In the case of Soupionas v Soupionas the Court found that:

“If people, after finding solace and satisfaction in each other’s physical company for a period of years (in casu, by living together), decide to marry, the legal consequences of the marriage must be an important motivating factor for that contract of marriage and, consequently, all the material consequences of that marriage must have been thoroughly contemplated between the parties and it would be sound public policy, in an action for divorce where the Court has to decide whether or not to order the forfeiture of the benefits of the marriage in community of property, to enforce such contractual views of the two parties against each other”.

In the present case the Court took into account that the parties had lived together from 1969 until their marriage in 1973. This was one of the factors the Court took into consideration in awarding a forfeiture order. The Court allowed certain special payments to be awarded to the wife, and furthermore that the joint estate of the parties in South Africa be divided equally between the parties. The estate which the defendant had in Greece was not included in this part of the order as it had been totally derived from the defendant’s own family in Greece and had no connection with the plaintiff at all.

In looking at the forfeiture aspect of the case, the Court found no substantial misconduct. The Court did however take note that the plaintiff (lady) was a very violent lady, but that the defendant had lived with her prior to the marriage for many years and he knew what he was getting himself into.

The Court also looked at the defendant’s conduct. He had been involved in an intimate emotional relationship with a third party during the course of the marriage, although adultery was not able to be proven. The Court also looked at the assaults by the defendant on the plaintiff, which happened on more than one occasion. Another factor in determining whether there should be forfeiture or not, is the contribution of each party to the joint estate. The plaintiff had contributed towards the parties’ joint estate during their period of co-habitation prior to marriage and after marriage.

As appears from the above case, the courts take into account certain factors in determining whether there should be a forfeiture order or not, namely whether there has been substantial misconduct, financial contribution of each party, and the duration of the marriage. In this particular case the Court even looked at the period of co-habitation of the parties prior to the marriage.

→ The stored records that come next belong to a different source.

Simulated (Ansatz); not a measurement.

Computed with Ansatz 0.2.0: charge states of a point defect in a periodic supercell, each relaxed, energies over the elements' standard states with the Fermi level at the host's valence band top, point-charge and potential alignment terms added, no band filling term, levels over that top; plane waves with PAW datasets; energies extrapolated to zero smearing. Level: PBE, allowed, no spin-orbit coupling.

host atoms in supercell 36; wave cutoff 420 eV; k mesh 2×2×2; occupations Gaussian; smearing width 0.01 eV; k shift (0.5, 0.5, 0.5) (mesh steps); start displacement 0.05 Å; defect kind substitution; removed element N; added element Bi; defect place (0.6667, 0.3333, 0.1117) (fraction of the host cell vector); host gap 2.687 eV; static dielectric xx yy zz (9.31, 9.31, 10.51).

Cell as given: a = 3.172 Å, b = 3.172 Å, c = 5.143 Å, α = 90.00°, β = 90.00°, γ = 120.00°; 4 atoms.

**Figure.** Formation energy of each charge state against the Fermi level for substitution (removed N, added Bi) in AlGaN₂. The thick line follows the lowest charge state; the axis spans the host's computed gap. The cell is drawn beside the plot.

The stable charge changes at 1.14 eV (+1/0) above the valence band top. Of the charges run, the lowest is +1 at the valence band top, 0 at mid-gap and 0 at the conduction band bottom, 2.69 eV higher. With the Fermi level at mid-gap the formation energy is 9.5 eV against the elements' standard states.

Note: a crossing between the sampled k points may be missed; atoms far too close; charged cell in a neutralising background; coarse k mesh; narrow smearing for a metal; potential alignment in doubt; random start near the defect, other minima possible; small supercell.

It is quite common also for a court to award a partial forfeiture order, as seems to be the case here, where the plaintiff forfeited such interests as she might have in any assets of the joint estate outside South Africa. It is seldom that a party will receive a full one hundred percent forfeiture order. This would occur normally in a situation where one party was convicted as a criminal during the course of the marriage, and made absolutely no contribution to the joint estate.